Every week, Alex Guarnaschelli, host of Alex’s Day Off, shares with readers what she’s eating — whether it’s from the farmers’ market or fresh off the boat, she’ll have you craving everything from comfort food to seasonal produce.
You know how a recipe can be sentimental because you remember the first time you made it or the first time you ate the result? This recipe was one of the very first things I ever made in a professional kitchen, but before I was making it, I was eating the results hot every day out of the oven. While working at Larry Forgione’s An American Place, the biscuits would come out of the convection oven in the back of the kitchen just a few minutes before dinner service.
What is it about the smell of baked goods that turns us into homing pigeons? It was like I could sense they were ready all the way over in the pantry area where I was preparing salads. I would sneak to the back and standing in front of the warmth of the oven, break the biscuit in half and drop a little pat of butter inside.
Recipes are always telling us to allow the biscuits to “rest before baking” and to allow them to “cool before eating.” I’m not very good at following those parts of the recipe. Now, I make them for my daughter, who mischievously swipes one just as they emerge from the oven. She also loves when I use them to make her little sandwiches with ham and slices of tomato or with roasted white mushrooms and garlic.

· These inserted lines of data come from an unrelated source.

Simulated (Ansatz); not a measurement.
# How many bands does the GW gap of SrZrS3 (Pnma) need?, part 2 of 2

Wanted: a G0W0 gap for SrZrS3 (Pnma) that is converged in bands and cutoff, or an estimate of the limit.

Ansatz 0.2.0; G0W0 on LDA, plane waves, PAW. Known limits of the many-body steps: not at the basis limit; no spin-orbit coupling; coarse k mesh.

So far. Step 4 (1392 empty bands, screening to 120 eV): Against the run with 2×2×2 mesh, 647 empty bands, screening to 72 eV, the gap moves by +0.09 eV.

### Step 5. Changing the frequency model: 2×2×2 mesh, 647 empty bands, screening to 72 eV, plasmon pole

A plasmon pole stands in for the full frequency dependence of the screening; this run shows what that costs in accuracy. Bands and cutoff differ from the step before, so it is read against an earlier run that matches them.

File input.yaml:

Cheese Biscuits (recipe based on and inspired by Larry Forgione’s recipe)
Makes about 24 biscuits
3 cups unbleached, all-purpose flour plus some additional for rolling
1 tablespoon plus 1 1/2 teaspoons baking powder
2 teaspoons granulated sugar
2 1/4 teaspoons salt
2 1/2 cups heavy cream
½ cup grated, sharp cheddar cheese
½ cup grated Parmesan cheese
Preheat oven to 350 degrees F.
In a large bowl, sift together the flour, baking powder, sugar and salt.
Add the cream and cheese to the dry ingredients. Use your hands to mix the dough, taking care that all ingredients are well blended. Turn the biscuit mixture onto a lightly floured flat surface, and with floured hands, pat the biscuit mix down until it is about 1 inch thick. Note: If the outside edges start to show cracks, cup the outer edge with your hands and push the dough toward its own center. Pat the edges so the dough is a 1-inch square. Lightly flour a knife (to avoid sticking as you cut) and slice the biscuits into 1 1/2 inch by 1 1/2-inch squares. This way, you won’t make scraps and all will be used. “Reflour” the knife each time you make a cut.
Arrange the biscuits (with some distance between each) on a nonstick baking sheet or one layered with a sheet of parchment.
Bake for 15-18 minutes, or until they start to brown lightly. Remember the biscuits will continue to cook even after they are removed from the oven.
Note: These freeze really well. Freeze raw and bake as you need them. Don’t leave unbaked biscuits in the fridge for more than a few hours.